The History Channel special on Amelia Earhart this week fell flat with respect to finding the fate of the famed aviatrix, but, in addition to discrediting The History Channel, the special may have also helped debunk a major concern of climate change alarmists. The evidence for the survival of Earhart and navigator Fred Noonan was largely based on photograph. Ironically, it is a History Channel photograph that, if accurate, causes problems for the climate change crowd.
The “lost evidence” for Earhart’s survival consisted of a photograph that showed people who resembled Earhart and Noonan on a dock on Jaluit Atoll in the Marshall Islands. The History Channel’s assumption, based on the resemblance of the people in the photo to Noonan and Earhart, was that the pair had survived their last flight and were taken prisoner by the Japanese and later executed.
In a post on July 9, Japanese military history blogger Kota Yamano challenged the History Channel claim. Yamano said that an internet search for the picture revealed that it was taken too early to be Earhart and Noonan. The picture was originally published in a travelogue, “The Ocean's ‘Lifeline’: The Condition of Our South Seas,” in 1935, two years before the disappearance of Earhart and Noonan.
“The photo was the 10th item that came up,” Yamano said in an interview with The Guardian. “I was really happy when I saw it. I find it strange that the documentary makers didn’t confirm the date of the photograph or the publication in which it originally appeared. That’s the first thing they should have done.”
There were other problems with The History Channel theory as well. The Daily Beast points out that when Charles Lindbergh made an emergency landing in Japan in 1931, he was given a hero’s welcome. The Daily Beast also cites a Japanese book from 1982 that detailed the story of a crewman on the Japanese navy ship in the picture. According to the testimony of Japanese veterans, the Japanese navy was instructed to join the search and rescue effort for Earhart. The ship’s log contains no mention of Earhart or Noonan.
Earhart and Noonan disappeared on July 2, 1937. At that time, relations between the US and Japan were still good. The attack on Pearl Harbor was four years away. Even though fighting in the Pacific predated America’s entry into World War II, the region was still largely peaceful at the time. Japan’s war with China began five days after Earhart’s disappearance with a battle between Japanese and Chinese forces at Marco Polo bridge in Beijing. At the time, Earhart disappeared, the Japanese had not motive to keep her rescue a secret.
The theory that Earhart went off course on her way to Howland Island and wound up crash landing in the Marshall Islands also strained credulity. The Marshall Islands are 1,000 miles away from Earhart’s intended target. To end up there, Earhart and Noonan would have had to fly to the vicinity of Howland Island, realize that they were lost, and then, low on fuel and disoriented in bad weather, fly past numerous other islands for another thousand miles.
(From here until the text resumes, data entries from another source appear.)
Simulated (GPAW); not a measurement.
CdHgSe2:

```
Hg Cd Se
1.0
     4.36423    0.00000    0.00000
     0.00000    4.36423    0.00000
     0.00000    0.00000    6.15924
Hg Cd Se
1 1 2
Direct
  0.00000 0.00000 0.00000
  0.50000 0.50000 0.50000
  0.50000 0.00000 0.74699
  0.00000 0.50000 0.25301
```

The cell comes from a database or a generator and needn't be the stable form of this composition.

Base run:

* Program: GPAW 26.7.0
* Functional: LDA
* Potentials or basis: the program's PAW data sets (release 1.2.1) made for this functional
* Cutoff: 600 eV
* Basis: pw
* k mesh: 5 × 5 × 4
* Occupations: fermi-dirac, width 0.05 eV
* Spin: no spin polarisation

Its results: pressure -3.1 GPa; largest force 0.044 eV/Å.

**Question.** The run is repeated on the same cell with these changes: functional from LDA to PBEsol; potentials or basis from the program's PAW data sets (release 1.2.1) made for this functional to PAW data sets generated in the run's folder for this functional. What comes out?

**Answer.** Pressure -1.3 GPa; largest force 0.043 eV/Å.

On the other hand, Steve Milloy of Junk Science claims that a graphic used in The History Channel’s documentary undermines the argument for rising sea levels due to climate change. The graphic shows Mili Atoll, an island in the Marshall Islands, with markings that say “area between blue lines was shore in 1937.” The blue lines on the photo show a forested area in 2017. If the History Channel photo is accurate, Mili Atoll has grown since 1937 instead of getting smaller due to rising seas.
The History Channel documentary does point out that coral islands can change shape over time. A 2015 report by New Scientist found that, even if sea levels rise, many islands are rising faster.
If the History Channel expose’ was truly a bust on the scale of Gerado’s unveiling of Al Capone’s vault, what really happened to Earhart and Noonan? Sometimes the simplest and most obvious explanation is also the correct one. The pair were using primitive navigation methods to Howland Island, a small, isolated speck of land. The Pacific is a very big ocean and Earhart and Noonan are most likely at the bottom of it.